The news is not good. In fact it is downright scary.
Consider this: of all franchises in all sports, the lowly Seattle Mariners have seen the biggest drop in attendance. MLB, NFL, NBA, NHL, group them all together and Mariner fans have left what they perceive as a sinking ship at a faster rate than anyone.
Between 2002 and 2012, according to the website 24/7 Wall Street, the attendance at Mariner games at Safeco dropped like a deadened bunt, to the thud of 51%.
Losing half your fan base in a decade says a lot. One can blame the economy and rising gas prices that keep those outside King County from going to many games, but that is, to some extent, a red herring.
The real problem is ownership and a string of poor General Managers who traded away promising rookies, or lost them to free agency, and signing, or trading for players who stunk up Seattle like rotting fish in a Pike Street Market dumpster. Adam Jones, Shin-Soo Choo, and Mike Morse are three former Mariners that have gone on to star for other teams. What a big difference thy could have made, had they stayed in Seattle.

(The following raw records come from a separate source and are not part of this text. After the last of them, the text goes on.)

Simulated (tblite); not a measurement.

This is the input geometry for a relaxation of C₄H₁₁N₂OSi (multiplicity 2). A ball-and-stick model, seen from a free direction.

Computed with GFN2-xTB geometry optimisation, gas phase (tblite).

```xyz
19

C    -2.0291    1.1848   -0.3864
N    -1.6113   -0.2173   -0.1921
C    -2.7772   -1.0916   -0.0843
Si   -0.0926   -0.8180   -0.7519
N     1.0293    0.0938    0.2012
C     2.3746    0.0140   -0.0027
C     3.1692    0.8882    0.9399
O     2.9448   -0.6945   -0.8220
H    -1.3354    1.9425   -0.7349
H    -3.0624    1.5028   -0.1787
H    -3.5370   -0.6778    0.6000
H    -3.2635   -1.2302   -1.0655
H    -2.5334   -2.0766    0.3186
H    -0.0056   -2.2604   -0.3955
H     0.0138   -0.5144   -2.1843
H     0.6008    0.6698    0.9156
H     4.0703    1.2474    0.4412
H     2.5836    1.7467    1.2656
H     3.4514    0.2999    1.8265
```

Fans have sent a message to the Mariner brass. They are tired of bad player moves, they are tired of losing every season, they are tired rising ticket prices for mediocre teams, they are tired of bad community relations like ownership not wanting an arena built in the SoDo district.The message ownership sent was clear. They said they were interested in profits, not going to the World Series. Thank you Howard Lincoln. They were unwilling to spend money to bring in a winner. I can understand how over the years they became gun shy. Consider Chone Figgins. When they did try to land free agents, they were often burned. But that gets back to wrong decisions. Figgins and Ichiro were the same type of player, both singles hitters. Third base is a power slot. The signing made no sense.
But you still must spend money to make money. You can always make a profit, make up the money spent by fielding a winner, getting into the playoffs. More games, more marketing, more money. Fans in today’s age want to see a winner, especially when they are overpaying on seats and concessions. But the Mariners were content with profits they continued to make. Until recently.
I wonder if the brass has read the article that said the Mariners have dropped 51% of their fans. Are they now going to wake up? Are they now going to bring in the right players to get the good ship Mariner sailing fast in deep waters? Or are they going to continue to sail in shallow waters, probably running aground on a sandy beach on an uncharted island?
If the downward spiral continues, maybe the Mariners will follow the Sonics to Oklahoma City.